We started with several variations of surya namaskara.  I tried to apply my earlier-in-the-day insight on how to raise my arms into urdhva hastanasa, involving timing the rotation of the arm bones with the lifting of my arms and the expansion of my upper-middle chest.  If I don’t get it right I get a click in my left shoulder.  Doesn’t hurt, but I prefer to avoid it.  What I had been doing is over exaggerating the delayed rotation of my left arm, but with the rotation sort of evolving spirally up my arm from the thumb and the timing of the breath I can get the left and right in sync and not-exaggerated.  The breath is the most important part for the avoidance of my click.

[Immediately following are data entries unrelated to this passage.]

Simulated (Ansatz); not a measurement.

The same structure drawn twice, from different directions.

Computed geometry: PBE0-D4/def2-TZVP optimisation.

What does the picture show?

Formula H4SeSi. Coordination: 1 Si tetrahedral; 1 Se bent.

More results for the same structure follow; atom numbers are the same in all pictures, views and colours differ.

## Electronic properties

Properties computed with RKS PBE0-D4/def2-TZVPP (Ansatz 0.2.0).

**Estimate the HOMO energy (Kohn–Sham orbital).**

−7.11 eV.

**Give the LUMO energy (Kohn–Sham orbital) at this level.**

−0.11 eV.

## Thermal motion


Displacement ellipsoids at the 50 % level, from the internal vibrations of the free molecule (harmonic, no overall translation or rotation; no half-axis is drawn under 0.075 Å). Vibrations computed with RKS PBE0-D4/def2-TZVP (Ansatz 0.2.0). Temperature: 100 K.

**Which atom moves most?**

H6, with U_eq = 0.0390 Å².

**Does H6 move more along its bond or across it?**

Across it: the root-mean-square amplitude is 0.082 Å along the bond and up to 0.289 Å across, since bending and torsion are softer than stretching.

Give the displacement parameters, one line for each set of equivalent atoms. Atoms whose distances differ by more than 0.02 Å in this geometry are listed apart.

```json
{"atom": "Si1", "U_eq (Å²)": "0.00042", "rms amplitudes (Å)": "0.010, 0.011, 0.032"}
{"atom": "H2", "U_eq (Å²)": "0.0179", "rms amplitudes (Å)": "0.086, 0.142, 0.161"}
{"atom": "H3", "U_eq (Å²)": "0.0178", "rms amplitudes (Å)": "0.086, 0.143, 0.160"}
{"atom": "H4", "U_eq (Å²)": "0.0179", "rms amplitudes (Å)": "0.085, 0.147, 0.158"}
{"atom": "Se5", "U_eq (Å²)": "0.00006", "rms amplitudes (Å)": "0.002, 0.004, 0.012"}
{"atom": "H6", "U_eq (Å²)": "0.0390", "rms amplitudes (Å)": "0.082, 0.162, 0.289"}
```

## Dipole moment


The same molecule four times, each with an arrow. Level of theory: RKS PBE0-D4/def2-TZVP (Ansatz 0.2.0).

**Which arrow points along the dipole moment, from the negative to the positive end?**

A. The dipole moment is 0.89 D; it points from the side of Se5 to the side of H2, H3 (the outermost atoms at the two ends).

I’m not really sure where we went from there in exact or full sequence, although I could probably correctly order in time 3 groups of disordered asanas.  However, after trying, I realized it was not the right idea.  It would be like trying to hold a pose past steadiness and ease.  I did, however, manage to visualize/feel myself doing many of the things we did, so that will suffice for my practice.  And will be what I begin doing immediately after my next class.

We ended with an 8 minute savasana and I really felt one with the pose, maybe a little too one with the pose because my last exhale probably extended to upwards of, I don’t know, maybe anywhere from 30 seconds to a minute, and I basically woke up with the final tuft of air being lower-abdomen thrust-out.  Oops.